When civilians rescued policemen— from rooftops, chinars and wardrobes

When civilians rescued policemen— from rooftops, chinars and wardrobes


SRINAGAR: While most ministers and officials of the state run away from the flood affected localities on September 07 their security guards manning houses were kept there on the assurance that they will be rescued later.
Four days in the marooned water and they did not receive any help. The water level had by that time inundated two storeys and there was no sign of promised help.
Meanwhile four men of Ikhrajpora had geared up to help and rescue their locality people. During their rescue they saved not only common people but saved police guards some of them who were stranded in wardrobes, rooftops and few on trees.
Sameer Ahmad, a teacher at a private school and an imam in a local mosque lead the four member team in deluged Ikhrajpora colony neighbouring Radio Colony and government quarters where the officials of the government reside. Sameer was accompanied by Mohammad Yousuf popularly known as Younis, Peer Zafar and Basharat Ahmad.
Narrating the incident how a constable Mohammad Salim was saved from quarter number J-16, Basharat says, “It was at 9 pm and I was returning home in my boat when a friend asked me to stay at his residence for night. I stopped there as it was dangerous to move forward in the night.”
Basharat stayed at Salim Abdullah’s house where some 15 men had found refuge among them some policemen too. “At around 11:30 pm a police man asked permission to smoke,” Basharat says. “While he was smoking on the terrace of second floor he heard screams asking for help, he ran inside narrating what he heard,” Basharat said.
They followed the voice and entered the quarter where former forest minister Ghulam Mohiudin Sofi lives. “We found Salim in a wardrobe. He was in a neck deep water,” said Basharat. They evacuated him and took him along to the place where they were staying. It was 12 am the intervening night of September 10 and 11.
The policeman was bulky. His two associates had abandoned him.
“His body was giving up so we lit up fire around him on the slab to warm him,” he said. The rescued constable had not eaten anything for four days. Next day they handed him over to police on the Rajbagh bund. “Its pathetic none of his friends came to his rescue,” Sameer commented.
“What is injurious to health saved a precious life in a different way,” Yousuf quips.

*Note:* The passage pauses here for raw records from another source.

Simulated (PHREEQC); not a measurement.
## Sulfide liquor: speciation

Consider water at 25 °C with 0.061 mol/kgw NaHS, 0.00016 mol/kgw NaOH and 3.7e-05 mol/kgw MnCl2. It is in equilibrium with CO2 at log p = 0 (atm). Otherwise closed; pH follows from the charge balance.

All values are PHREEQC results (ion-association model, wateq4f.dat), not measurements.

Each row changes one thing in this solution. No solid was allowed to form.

While roving through the colony and around, Sameer and his team found two policemen stationed in the IT minister, Feroze Khan’s quarter stranded on a chinar tree. “Younis brought them down and took them in boat to bund,” said Sameer. “It was God’s grace that we were there on time otherwise they would have died there,” said Yousuf alias Younis.  On the same day they saved a police man from the rooftop of the Radio colony also.
Sameer not only rescued people but for all the days he and his team would supply water and relief material to the households.
“We would collect the material from bund and drop them in houses,” Peer Zafar said.
After the floods receded the four men team started to clean the locality. “We did not wait for anyone to come and clean our locality. It is place we live in so it is our duty to clean all the debris,” Yousuf said. They fumigated the whole locality, cleaned houses and roads themselves.
When government announced that 50 kilograms of ration will be provided to every household the four-men team decided to distributed it door to door without letting people wait in queue. “It gets messy when people assemble at a single place,” said Sameer.
“We know each and every house so we delivered the rice bags to all the 360 families,” he said.
The work for these four men have not ended they still receive the ration supply from the government and drop it at the doorsteps of the entire household.
“People are in very bad situation and asking them to line up to collect ration seems a bad idea. So let them do their work we will make sure that they get what is meant for them,” commented Zafar.
Two dogs who used to roam the locality and are known as Govinda and Krish in the area, were also struck on a slab during the deluge. “They were stuck at two different places. We dropped bread and water daily to the places they were struck,” Sameer said.
When this reporter left Ikhrajpora, Govinda the local dog followed Sameer. “He now follows us whenever he finds us walking.”
When asked how many did you save Sameer caustically remarked, “Who keeps numbers in such times.”